When last comes first: the gender bias of names
By Linda B. Glaser
When talking about famous people, do you say “Darwin” but “Marie Curie?” Dickens but Emily Dickinson? Shakespeare but Jane Austen? What’s in a name – or part of a name – matters.
In new research, psychologists found that study participants, on average, were more than twice as likely to call male professionals – even fictional ones – by their last name only, compared to equivalent female professionals. This example of gender bias, say researchers, may be contributing to gender inequality.
The eight studies, which included men and women, showed the difference in naming affected participants’ judgments of professionals: When men were referred to only by surname, they were perceived as more famous and more important than the women, who were referred to by their first and last names.

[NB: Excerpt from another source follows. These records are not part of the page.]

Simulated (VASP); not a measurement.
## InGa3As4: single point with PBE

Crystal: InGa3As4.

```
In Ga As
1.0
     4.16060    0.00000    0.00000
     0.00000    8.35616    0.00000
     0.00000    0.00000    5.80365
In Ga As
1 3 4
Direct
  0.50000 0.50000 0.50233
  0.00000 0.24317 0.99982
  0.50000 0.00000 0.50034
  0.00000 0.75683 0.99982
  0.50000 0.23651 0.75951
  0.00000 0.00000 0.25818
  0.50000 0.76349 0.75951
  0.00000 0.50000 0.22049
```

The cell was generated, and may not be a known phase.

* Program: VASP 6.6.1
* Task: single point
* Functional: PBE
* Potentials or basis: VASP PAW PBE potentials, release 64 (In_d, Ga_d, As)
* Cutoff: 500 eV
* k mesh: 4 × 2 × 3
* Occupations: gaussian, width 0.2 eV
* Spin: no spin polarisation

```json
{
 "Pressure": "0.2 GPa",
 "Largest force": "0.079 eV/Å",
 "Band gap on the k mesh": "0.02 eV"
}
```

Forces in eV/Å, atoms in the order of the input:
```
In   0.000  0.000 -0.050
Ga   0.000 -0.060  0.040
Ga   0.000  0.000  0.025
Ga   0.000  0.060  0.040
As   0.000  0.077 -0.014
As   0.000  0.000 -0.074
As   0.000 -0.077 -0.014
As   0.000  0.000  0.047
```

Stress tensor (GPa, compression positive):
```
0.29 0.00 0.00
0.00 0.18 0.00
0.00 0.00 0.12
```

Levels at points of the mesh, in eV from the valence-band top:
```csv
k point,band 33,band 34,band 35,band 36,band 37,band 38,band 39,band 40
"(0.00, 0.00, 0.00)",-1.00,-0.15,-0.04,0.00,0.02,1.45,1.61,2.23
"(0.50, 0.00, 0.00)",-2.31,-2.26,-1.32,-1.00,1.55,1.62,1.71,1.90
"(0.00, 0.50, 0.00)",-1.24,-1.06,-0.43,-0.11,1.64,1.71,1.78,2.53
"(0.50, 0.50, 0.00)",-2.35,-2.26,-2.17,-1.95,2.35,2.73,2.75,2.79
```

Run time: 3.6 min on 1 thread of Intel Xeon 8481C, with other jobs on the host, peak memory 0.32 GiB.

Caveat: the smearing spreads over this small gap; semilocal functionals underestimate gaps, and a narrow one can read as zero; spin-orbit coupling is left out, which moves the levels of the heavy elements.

“This sort of judgment could result in more recognition, awards, funding and other career benefits, and suggests that a subtle difference in the way we talk about women and men might lead to bias,” wrote researchers Stav Atir, doctoral student, and Melissa Ferguson, professor and chair of psychology in the College of Arts and Sciences. The paper, “How Gender Determines the Way We Speak About Professionals,” was published June 25 in the Proceedings of the National Academy of Sciences.
Atir first noticed the discrepancy in naming when listening to political pundits on Israeli television, but she found the same held true of students and faculty at Cornell when they talked about scientists. “I wondered if there were any benefits to being referred to only by your surname,” she said.
One of their studies showed a clear benefit: Scientists identified by only their last names were considered by participants as 14 percent more worthy of receiving a National Science Foundation career award.
The studies looked at archival data in numerous online domains, including Rate My Professors. In an analysis of nearly 4,500 comments on that website, they found that students were 56 percent more likely to refer to a male professor by only his surname. In another study, political pundits on the radio, including Rush Limbaugh and NPR’s Terry Gross, were more than twice as likely to refer to well-known men by their last names only.
The gender bias was consistent throughout the studies, including one experiment in which participants writing about fictional scientists were more likely to refer to the male scientist by last name only.
The studies don’t show why the discrepancy in naming is happening, but one possibility is that surnames may be seen as male and less identified with women, said Atir, because women are less likely than men to keep their surname throughout their lives, and surnames typically pass from father to child. “But we haven’t looked at any domains that are female-dominated, so it’s also possible that when the default gender in a field is male, using the full name is a way to highlight that the person is a woman in a male-dominated field,” she said.
But doing so, said Ferguson, may undermine the woman’s prominence, since the implication is that the woman isn’t as well-known and thus needs to be identified by her full name – and if she isn’t as well-known, then she isn’t as important or deserving of recognition.
The implications for political campaigns could be significant, said Ferguson. “It’s possible that referring to a candidate by their full name instead of just the surname could have implications for fame and eminence.”
The researchers are planning additional studies to look at the implications and consequences of the gender bias in names. But just pointing out the discrepancy could have some effect, said Ferguson. “In my lab, we now pay more attention to how we refer to female scientists.”
Linda B. Glaser is a staff writer for the College of Arts and Sciences.